Tag Archives: origin

Vietnamese Dragon Origin Myth

“The legend goes that Lạc Long Quân, the King of the Dragonkind, lived in and reigned over Vietnam in about 3,000 BCE. Sometime in his life he married Âu Cơ, who was a goddess of birds. Quân fathered 100 children who all hatched at the same time with Âu Cơ. Once they were all born, the King and his wife realized that they could not live together anymore and raise all of the children together, so they split and the King went to the coast with 50 kids and the wife went to the mountains with the other 50. According to the legend, all of the Vietnamese people of today are directly descended from these 100 children, making us all dragon people.”
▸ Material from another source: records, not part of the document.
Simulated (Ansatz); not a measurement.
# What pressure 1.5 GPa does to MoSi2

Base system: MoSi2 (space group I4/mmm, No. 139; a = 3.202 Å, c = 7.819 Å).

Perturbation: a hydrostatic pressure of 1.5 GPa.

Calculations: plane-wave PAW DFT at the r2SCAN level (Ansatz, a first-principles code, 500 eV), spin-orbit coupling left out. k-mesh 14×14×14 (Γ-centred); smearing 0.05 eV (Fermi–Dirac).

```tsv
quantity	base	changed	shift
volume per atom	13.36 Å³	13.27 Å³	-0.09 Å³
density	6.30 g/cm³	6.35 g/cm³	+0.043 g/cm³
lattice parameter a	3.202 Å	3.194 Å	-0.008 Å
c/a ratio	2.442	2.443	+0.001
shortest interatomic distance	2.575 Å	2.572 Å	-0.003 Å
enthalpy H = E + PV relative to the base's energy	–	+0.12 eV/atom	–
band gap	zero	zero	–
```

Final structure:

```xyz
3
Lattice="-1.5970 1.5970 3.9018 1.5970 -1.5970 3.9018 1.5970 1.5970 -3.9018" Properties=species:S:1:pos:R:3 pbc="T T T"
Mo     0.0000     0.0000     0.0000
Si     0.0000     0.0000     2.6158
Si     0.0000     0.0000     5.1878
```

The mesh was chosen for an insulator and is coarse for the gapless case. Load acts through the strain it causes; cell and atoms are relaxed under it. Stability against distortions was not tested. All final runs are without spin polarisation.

This legend was collected from one of my friends. He is fully racially Vietnamese, and both of his parents emigrated from Vietnam to the US when they were adults. He said his parents try to keep their Vietnamese traditions alive, mostly through cooking traditions, but also through some stories. This is the only one he really remembers clearly. To him, it’s important because his parents identify strongly with it. They don’t actually believe that they are part dragon, but the myth takes on a more significant metaphorical meaning. I don’t really know enough about Vietnamese culture, but I could imagine that this myth provides the Vietnamese with a sense of unity as well as a divide between the mountainous peoples and the coastal peoples of Vietnam.

The (Rumored) Truth of Movie Popcorn’s Origin

The first informant is a 65-year-old man who grew up in Southside Chicago and Baltimore with his parents and two brothers. He is a father, grandfather, patent attorney, musician, and inventor.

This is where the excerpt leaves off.